Allison Nathan : Why do you think Bitcoin and other cryptocurrencies are in a bubble?

Nouriel Roubini: First of all, calling them currencies is a misnomer. A currency must have four characteristics: it must be a unit of account, a medium of exchange, a stable store of value, and serve as a single unit of pricing.

Bitcoin and most other cryptocurrencies lack these characteristics. They are not a unit of account; nothing is priced in Bitcoin. It is not a scalable means of payment; the Bitcoin network can only handle 7 transactions per second, while the VISA network can handle 65,000 transactions per second. It is not a stable store of value for goods and services; even at cryptocurrency conferences I have attended, Bitcoin payments are not accepted because price volatility can wipe out their profit margins overnight.

The cryptocurrency world does not provide a single unit of account in which the prices of different items can be denominated, as there are thousands of tokens, leading to limited price transparency. Even in ancient times, there was a more complex system that used shells as a single unit of account to compare the prices of different goods.

Bitcoin and other cryptocurrencies are also not assets. An asset has some cash flow or utility that can be used to determine its fundamental value. The dividends provided by stocks can be discounted to derive a valuation.

Bonds provide coupons, loans provide interest, and real estate provides rent or housing services. Commodities like oil and copper can be used directly in various ways. Gold has industrial uses, is used in jewelry, and has historically been a stable store of value against various tail risks (including inflation, currency devaluation, financial crises, and political and geopolitical risks).

Bitcoin and other cryptocurrencies have no income or utility, so there is no way to arrive at a fundamental value. A bubble occurs when something is priced far above its fundamental value.

But we cannot even determine the fundamental value of these cryptocurrencies, yet their prices have skyrocketed. In this sense, it seems to me like a bubble.

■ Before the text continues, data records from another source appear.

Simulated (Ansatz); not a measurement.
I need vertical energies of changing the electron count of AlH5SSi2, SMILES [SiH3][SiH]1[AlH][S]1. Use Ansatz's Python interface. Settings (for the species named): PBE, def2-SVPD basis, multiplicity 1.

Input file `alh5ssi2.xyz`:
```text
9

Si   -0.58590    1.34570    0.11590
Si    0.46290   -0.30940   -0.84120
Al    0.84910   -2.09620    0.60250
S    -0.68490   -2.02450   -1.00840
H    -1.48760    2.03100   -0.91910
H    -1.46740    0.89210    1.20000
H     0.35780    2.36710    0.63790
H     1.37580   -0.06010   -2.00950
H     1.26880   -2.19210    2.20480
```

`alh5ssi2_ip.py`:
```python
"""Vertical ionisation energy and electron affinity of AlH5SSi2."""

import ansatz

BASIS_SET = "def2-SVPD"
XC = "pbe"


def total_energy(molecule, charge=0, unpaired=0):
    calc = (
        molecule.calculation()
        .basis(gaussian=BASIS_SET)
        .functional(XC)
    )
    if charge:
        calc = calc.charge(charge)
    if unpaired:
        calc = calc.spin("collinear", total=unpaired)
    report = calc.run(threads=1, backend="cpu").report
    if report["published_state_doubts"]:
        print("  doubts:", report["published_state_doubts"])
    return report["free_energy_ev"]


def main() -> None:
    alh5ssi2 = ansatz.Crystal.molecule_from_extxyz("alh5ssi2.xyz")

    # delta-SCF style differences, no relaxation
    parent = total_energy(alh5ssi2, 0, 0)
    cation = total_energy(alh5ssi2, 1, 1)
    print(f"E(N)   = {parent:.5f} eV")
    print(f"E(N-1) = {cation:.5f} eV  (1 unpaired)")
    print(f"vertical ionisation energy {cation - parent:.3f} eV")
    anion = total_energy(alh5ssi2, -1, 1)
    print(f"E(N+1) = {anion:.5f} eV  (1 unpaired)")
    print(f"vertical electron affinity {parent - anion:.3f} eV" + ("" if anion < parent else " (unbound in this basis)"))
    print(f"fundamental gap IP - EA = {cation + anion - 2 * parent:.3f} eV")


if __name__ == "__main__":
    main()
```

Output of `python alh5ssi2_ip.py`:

Allison Nathan **: *If there is a bubble, why are more institutions interested in participating in cryptocurrencies? Does this help stabilize and legitimize the market?*

Nouriel Roubini: Due to high trading volumes, facilitating trading activities, custody services, etc., it is worthwhile. But do institutional investors really want to get more involved? Maybe some do, but I don't think it will become mainstream.

There is a view that since only a small portion of institutional funds are currently invested in Bitcoin relative to gold, Bitcoin's price could soar due to asset reallocation from gold. But I doubt institutions want their asset exposure to drop 15% overnight. There is also a risk that investment products backed by real assets will eventually replace Bitcoin as an alternative store of value.

Bitcoin may one day disappear, but gold will not. The idea of CFOs investing in crypto assets is completely insane. No serious company would do this because treasury accounts must invest in the least risky stable assets, even if their returns are very low. Any CFO who invests in something that drops 15% in value overnight would be fired.

Of course, Elon Musk can do that because he is the boss, although he later somewhat abandoned Bitcoin due to environmental concerns. But very few people are in that position.

Allison Nathan **: *But didn’t gold also have periods of high volatility before it matured as an institutional asset?*

Nouriel Roubini: While gold has experienced periods of volatility, a series of economic fundamentals usually drive price fluctuations. Gold rises with inflation and inflation expectations because it is an inflation hedge, and it falls when the Fed tightens monetary policy and interest rates rise, both nominally and in real terms, for the same reasons.

Gold has an inverse relationship with the value of the dollar because a devaluation of the dollar leads to higher production costs and prices for commodities, including gold. When there are severe political or geopolitical risks or financial crises, the value of gold rises because it is a safe-haven asset, as do the Swiss franc, yen, and U.S. Treasury bonds. A whole set of variables can be used to determine the demand for gold relative to its supply, making it possible to establish a fundamental price.

In contrast, the prices of Bitcoin and other cryptocurrencies have no consistent relationship with economic fundamentals, which explains their volatility or suggests that it will eventually fade.

Allison Nathan **: *But given that Bitcoin does not face the risk of currency devaluation, can’t it serve as an inflation hedge like gold?*

Nouriel Roubini: Admittedly, inflation and inflation expectations have risen, the dollar has begun to weaken, and the U.S. breakeven point is now well above 2%. But while the prices of gold and other inflation hedges reflect these changes to some extent, at its peak, Bitcoin's price surged from a low of $5,000 to over $60,000 in just one year.

This cannot be explained by concerns about currency devaluation because if there were such strong concerns, other assets like gold and TIPS might have rebounded more. Therefore, the rise in Bitcoin and other crypto prices must be driven by other factors.

Does Bitcoin provide protection against devaluation? At least in the world of cryptocurrencies, it cannot, because the rules of crypto dictate the increase in supply and limit the total supply to 21 million.

However, just because something is scarce does not mean it has fundamental value. It is not difficult to create something with limited supply, and there is no reason to artificially create scarcity to make it valuable.

Apart from Bitcoin, the supply of most cryptocurrencies is determined by a group of whales and insiders based on arbitrary rules that can be used to temporarily increase supply. Given the explosion in the number of token types, their supply is actually growing much faster than any central bank's balance sheet.

Scarcity also does not make something a reliable store of value. The dollar took a hundred years to truly devalue by 90%. In 2018, thousands of cryptocurrencies lost as much value in just 12 months, and even Bitcoin dropped by over 80%. That is devaluation.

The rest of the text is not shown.